Moneybox

Weekend Cocktail Chatter

The big news this week actually happened last week, when the number of jobs created in the month of February came in slightly below the highest estimates, and the bond market leapt for joy. Actually, the bond market really leapt–not that I have any idea what a market leaping looks like–because the report that contained the new jobs number also showed that wages rose just 0.1 percent last month. It must be so odd to be a bond trader, knowing that the market’s going to rise only if millions of Americans are home wishing their paychecks were just a little bit bigger.

In any case, it was a buoyant week on Wall Street, the kind that got people talking about Dow 10,000 again, and that brought tech stocks roaring back. Consumers keep buying, Internet stocks keep going up, and there’s a musical based on Bright Lights, Big City on Broadway. Don’t you ever get the feeling that this will all end in tears? On the other hand, the job market’s booming, profits are better than expected, and productivity is soaring. So maybe the Golden Age is here. At least until the millennium arrives. Until then, we’ve still got Cocktail Chatter to occupy our attention for a brief minute (or two, if I’m lucky).

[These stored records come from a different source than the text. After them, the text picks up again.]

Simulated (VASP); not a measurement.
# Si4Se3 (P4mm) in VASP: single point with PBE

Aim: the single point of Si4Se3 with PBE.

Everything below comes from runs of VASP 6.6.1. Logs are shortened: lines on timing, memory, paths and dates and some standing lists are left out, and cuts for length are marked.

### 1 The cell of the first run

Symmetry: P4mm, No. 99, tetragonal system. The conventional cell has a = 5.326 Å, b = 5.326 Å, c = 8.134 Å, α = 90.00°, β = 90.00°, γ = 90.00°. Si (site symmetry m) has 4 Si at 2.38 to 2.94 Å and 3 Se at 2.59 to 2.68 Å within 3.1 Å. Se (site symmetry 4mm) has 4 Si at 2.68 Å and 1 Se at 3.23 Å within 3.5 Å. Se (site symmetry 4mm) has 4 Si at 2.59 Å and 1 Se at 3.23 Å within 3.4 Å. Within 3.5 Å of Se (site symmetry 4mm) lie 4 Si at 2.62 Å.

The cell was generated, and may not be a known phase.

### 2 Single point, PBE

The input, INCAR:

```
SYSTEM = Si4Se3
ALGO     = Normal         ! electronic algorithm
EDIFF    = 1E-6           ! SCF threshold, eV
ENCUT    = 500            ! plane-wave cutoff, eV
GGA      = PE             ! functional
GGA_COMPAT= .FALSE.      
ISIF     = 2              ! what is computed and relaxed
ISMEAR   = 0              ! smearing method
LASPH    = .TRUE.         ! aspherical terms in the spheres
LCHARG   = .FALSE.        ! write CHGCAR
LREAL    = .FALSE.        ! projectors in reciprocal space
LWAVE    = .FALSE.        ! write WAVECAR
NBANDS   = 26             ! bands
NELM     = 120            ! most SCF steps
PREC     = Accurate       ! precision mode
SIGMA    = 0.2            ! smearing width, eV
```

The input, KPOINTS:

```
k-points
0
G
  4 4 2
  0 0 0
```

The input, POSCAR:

1. “Banque National de Paris made a $37 billion takeover offer for two of its largest rivals in a deal that, if it goes through, will create the world’s biggest bank. Its two rivals, meanwhile, called the bid ‘a hazardous venture.’ I like the 19th century ring of ‘hazardous venture.’ You can almost see the dreams of being Rothschilds dancing through the bankers’ heads.”

2. “Japan Tobacco paid $8.5 billion for R.J. Reynolds’ international tobacco assets. That’s about $1.5 billion more than anyone else thought they were worth. I keep waiting for Japan Tobacco to announce that it thought it was paying 8.5 billion yen.”

3. “According to the New York Times, Philip Morris sold 945 billion cigarettes last year. How’d that be for an ad slogan: ‘In 1998 alone, we sold 945 billion carcinogen-delivery devices. And in 1999, we hope to sell even more. We’re Philip Morris.’ “

4. “Al Gore unveiled a plan ‘to strengthen the rights of airline passengers,’ consisting mainly of rules designed to push airlines to tell passengers about how they deal with what are essentially unavoidable problems. They should just call it the ‘Here’s exactly why we’re pissing you off, even though there’s nothing you can do about it’ initiative.”

5. “Sony announced that it would be cutting 10 percent of its workforce and closing a fifth of its factories in the next four years, thereby joining a host of other Japanese companies that have embarked on ambitious restructuring plans. The question is: If, in the 1980s, we thought Japanese companies promised lifetime employment, and now we find out that they don’t, were they ever promising lifetime employment, or did everyone know ‘lifetime’ just meant ‘lifetime unless we run into some trouble along the way’?”

6. “Ecuador, which is essentially on the verge of collapse, declared a 60-day state of emergency in response to a tumbling currency that has led to bank holidays and inflationary pressures. I can see the Quito News headline now: ‘Wall Street to Ecuador: Drop Dead.’ “

7. “Giant Dutch retailer Royal Ahold announced that it would be buying grocery-store chain Pathmark for $250 million. I know there’s a clogs and tulip joke in there somewhere, but for the life of me, I can’t find it.”